The tempo is picking up around the Brexit negotiations ahead of next week’s summit of EU leaders.
“Nine days left. Stay tuned,” tweeted Germany’s Brexit co-ordinator.
Much of the work is the painstaking rewriting of documents.
Officials from the remaining 27 countries have been locked in epically-long meetings, revising the first draft of the Brexit treaty published by the European Commission on 28 February.
A lot of the activity has focused on the section dealing with the transition period, which the government calls the “implementation phase”.
‘Good faith clause’
Diplomats have added a “good faith” clause at the request of the UK. It will commit both sides to respecting each others’ interests during the period.
The EU will also make a pledge that the UK should be treated as fairly as a member state during that time.
There are some technical tweaks to the section on the European Investment Bank, more specifics about how the UK will be consulted over foreign policy decisions and clarification of how London will be involved in the allocation of fishing quotas.
Although it is not clear that Britain will get the consultation mechanism for new rules and regulations generated in Brussels during the transition period that it wants.
The EU27 have been unimpressed by the UK’s proposal that EU nationals coming to Britain after Brexit Day will receive fewer rights than EU nationals who arrived beforehand.
It also sounds as if the end-point will stay as 31 December 2020, which is shorter than Theresa May had suggested.
But some countries think there should be some flexibility about the date to cater for unforeseen circumstances and this could end up somewhere in the text.

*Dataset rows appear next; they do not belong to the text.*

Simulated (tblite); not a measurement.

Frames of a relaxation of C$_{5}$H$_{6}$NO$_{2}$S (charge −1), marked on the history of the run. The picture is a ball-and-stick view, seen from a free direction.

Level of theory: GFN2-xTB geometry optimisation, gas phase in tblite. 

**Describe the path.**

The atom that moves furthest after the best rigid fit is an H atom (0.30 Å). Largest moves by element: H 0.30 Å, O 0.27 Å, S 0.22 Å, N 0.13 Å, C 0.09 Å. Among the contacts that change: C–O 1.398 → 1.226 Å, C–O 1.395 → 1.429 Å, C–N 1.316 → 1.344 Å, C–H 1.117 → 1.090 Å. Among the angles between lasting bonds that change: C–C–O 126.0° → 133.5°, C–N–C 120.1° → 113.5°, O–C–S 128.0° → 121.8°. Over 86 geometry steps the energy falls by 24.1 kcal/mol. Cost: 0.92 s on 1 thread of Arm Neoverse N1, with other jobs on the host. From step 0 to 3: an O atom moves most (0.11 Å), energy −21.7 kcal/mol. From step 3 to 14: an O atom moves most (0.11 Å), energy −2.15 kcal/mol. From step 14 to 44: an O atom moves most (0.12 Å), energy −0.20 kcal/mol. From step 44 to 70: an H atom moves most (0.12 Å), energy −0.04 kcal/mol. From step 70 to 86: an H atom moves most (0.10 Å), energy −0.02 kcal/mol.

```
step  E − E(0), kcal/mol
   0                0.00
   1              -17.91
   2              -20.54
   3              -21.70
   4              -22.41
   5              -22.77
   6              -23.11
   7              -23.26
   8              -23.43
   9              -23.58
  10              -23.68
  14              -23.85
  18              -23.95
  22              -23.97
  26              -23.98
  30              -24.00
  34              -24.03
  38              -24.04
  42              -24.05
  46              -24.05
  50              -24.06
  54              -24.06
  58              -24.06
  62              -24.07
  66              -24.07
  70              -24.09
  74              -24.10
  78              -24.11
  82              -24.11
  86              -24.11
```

The document could change again before it’s signed off by the EU. It will then be shared with the UK and officially become part of the negotiations.
That’s the divorce deal. The other paper floating around Brussels is the European Council’s draft guidelines for the talks over the future relationship – the blueprint for the next phase of talks.
This has been tweaked too. The description of the future trade deal has been upgraded to a “balanced, ambitious and wide-ranging free trade agreement”.
A line about the UK not being allowed to participate in the EU’s agencies has been redrafted to make clear it refers to participation “in the decision-making” of those agencies, which some will interpret as clearing the way to the associate membership sketched out by the prime minister in her Mansion House speech.
But the paragraph about “the negative economic consequences” of Brexit has been amended to specify that the UK will be the side that suffers most.
And the section that glaringly omits financial services from the future relationship now mentions them – but only to say that the EU will seek to protect its financial stability and regulatory regime.
This document could change again too.
It’s difficult to sum up the alterations as wins or losses for the UK or a hardening or softening of the EU position but it is more proof of the bureaucratic give-and-take going on behind closed doors.